It’s time we took a look at the characteristics of dynamos – those people who are just nailing their legal careers, constantly growing, and scoring goals at every opportunity.
Not too long ago I wrote about “cruisers”. You know – those people who are just content with where they are at, and have no desire to change or improve anything? Well, that’s not what we should be aiming for as young lawyers. In reality, it’s the antithesis of what we should be aiming for.
As before, the principles I’m discussing today are distilled from David Maister’s book “True Professionalism” which I thoroughly recommend you take a look at.
Dynamos are Headed Somewhere in their Career
Dynamos are people who are in the middle of their legal career, not at the end. They are working towards fulfilling a plan, and always know where they are going. They are not “stuck” or “content” with their current position, seeing it more as a stepping stone to the next place.
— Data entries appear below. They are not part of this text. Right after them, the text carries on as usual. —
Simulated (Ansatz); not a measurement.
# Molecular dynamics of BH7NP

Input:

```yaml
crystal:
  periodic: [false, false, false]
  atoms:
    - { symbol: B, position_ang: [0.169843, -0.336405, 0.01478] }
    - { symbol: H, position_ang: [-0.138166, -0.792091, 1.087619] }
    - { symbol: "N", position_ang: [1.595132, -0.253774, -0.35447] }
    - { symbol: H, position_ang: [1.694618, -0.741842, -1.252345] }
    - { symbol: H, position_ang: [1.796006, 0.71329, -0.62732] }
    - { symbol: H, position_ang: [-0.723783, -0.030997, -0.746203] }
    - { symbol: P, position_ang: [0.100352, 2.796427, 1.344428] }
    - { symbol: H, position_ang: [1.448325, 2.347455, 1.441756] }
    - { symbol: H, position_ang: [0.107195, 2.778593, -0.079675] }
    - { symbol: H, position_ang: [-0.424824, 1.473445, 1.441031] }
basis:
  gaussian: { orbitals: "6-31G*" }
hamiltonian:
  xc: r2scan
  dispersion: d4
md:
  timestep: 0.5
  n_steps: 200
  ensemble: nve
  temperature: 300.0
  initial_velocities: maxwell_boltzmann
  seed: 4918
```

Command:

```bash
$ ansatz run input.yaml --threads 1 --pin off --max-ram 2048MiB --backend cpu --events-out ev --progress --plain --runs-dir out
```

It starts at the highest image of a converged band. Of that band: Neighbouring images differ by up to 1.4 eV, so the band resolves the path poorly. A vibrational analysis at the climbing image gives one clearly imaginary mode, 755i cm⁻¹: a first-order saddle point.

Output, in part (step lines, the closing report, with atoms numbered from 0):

Dynamos are Constantly Learning
Dynamos are always working to learn something new, and continually add to their skills and knowledge.
They understand that if they don’t keep up a habit of constant improvement they will fall behind in the blink of an eye.
Dynamos are Always Improving
Along with learning, but not identical to it, is improvement. Dynamos are constantly looking to improve their current skills.
How is this different from learning? Well, a cruiser might have the necessary knowledge to do something, but simply choose not to implement it.
A dynamo on the other hand will always be looking for opportunities to ensure that they are doing better at something today than they were yesterday. This takes not just the acquisition of new knowledge and skill, but also the strategy needed to develop new habits and implement them into life.
Dynamos Take On Challenges
Most lawyers don’t have too much of a problem with this, but some people shy away from taking responsibility. Dynamos, however, want that responsibility, they want the challenge, they enjoy the tough projects – because all of these things are an opportunity to learn, improve and grow.
Dynamos are the people who put their hand up for the jobs that need to be done, but others are afraid of.
So What are You?
Are you a dynamo? Don’t just say yes for that nice feeling of self-delusion that accompanies such statements.
What evidence is there that you are a dynamo in your legal career? Do you meet these criteria, or have some others which demonstrate your constant endeavours towards active career development and self-improvement?